Brian Cox: new freeze in research funding would be ‘dire’ for UK science

Physicist warns that the UK’s high scientific output is based on investment made ‘decades’ ago

September 16, 2015

Another freeze in research funding over the next five years would be “dire” for UK science, according to Brian Cox.

The University of Manchester physicist and TV presenter was speaking to MPs as the sector braces itself for the government spending review in November.

In the last review in 2010, the research budget was held flat in cash terms – which equated to about a 10 per cent real cut.

The Department for Business, Innovation and Skills has been ordered to model cuts of up to 40 per cent for the review, which will set out the government’s spending plans for the next five years.

“If there’s another flat cash settlement, then realistically, it’s dire,” Professor Cox told the House of Commons Science and Technology Committee yesterday afternoon.

“That’s not my opinion, it seems to be the opinion unanimously of the research councils,” he said.

In particular he focused on the consequences for the Science and Technology Facilities Council, for which another five years of flat cash would be an “absolute disaster”.

“Unless there’s something like a 10 per cent increase in its budget, essentially it will either pull out of major areas of research or will see a collapse in the funding of younger researchers. And that’s extremely important,” Professor Cox told MPs.

“That’s very serious and I get the sense that the same problems exist across all research councils.”
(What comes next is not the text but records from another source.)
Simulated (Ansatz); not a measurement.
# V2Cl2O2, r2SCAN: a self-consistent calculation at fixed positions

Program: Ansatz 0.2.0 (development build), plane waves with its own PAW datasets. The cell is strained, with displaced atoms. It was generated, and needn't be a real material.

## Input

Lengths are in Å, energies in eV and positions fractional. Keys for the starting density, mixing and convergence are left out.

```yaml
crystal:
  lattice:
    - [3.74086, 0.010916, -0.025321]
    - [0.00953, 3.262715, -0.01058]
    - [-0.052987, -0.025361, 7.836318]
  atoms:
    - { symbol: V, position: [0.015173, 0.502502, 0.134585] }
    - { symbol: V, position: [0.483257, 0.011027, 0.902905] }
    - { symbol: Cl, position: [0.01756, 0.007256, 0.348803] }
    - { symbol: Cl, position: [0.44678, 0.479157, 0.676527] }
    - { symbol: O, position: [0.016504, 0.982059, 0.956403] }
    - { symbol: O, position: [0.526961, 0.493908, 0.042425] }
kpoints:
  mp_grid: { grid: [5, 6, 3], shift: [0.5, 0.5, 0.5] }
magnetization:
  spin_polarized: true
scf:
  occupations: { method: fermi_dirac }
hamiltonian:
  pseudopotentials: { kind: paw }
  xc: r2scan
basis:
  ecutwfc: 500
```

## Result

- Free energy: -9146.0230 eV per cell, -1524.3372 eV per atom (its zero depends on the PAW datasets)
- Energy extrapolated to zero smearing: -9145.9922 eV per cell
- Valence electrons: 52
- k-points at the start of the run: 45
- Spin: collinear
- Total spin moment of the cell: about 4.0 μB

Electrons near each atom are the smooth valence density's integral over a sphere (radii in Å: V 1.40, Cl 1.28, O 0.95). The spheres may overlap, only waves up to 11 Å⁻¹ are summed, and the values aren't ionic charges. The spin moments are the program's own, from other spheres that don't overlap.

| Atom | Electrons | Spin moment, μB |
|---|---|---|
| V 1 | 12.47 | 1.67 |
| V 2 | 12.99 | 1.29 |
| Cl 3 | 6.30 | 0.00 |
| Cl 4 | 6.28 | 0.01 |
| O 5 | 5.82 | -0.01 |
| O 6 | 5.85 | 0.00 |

Although he acknowledged that the UK still “just about” had a world-class research base, he said that good current performance was based on previous investments. “We’re reaping the rewards of decisions made decades ago,” Professor Cox said.

Scientific facilities were currently lying unused, so small increases in funding would increase productivity significantly.

According to the campaign group Science is Vital, another five years of flat cash would mean that by 2020, relative to GDP, research funding would have been cut by nearly 25 per cent.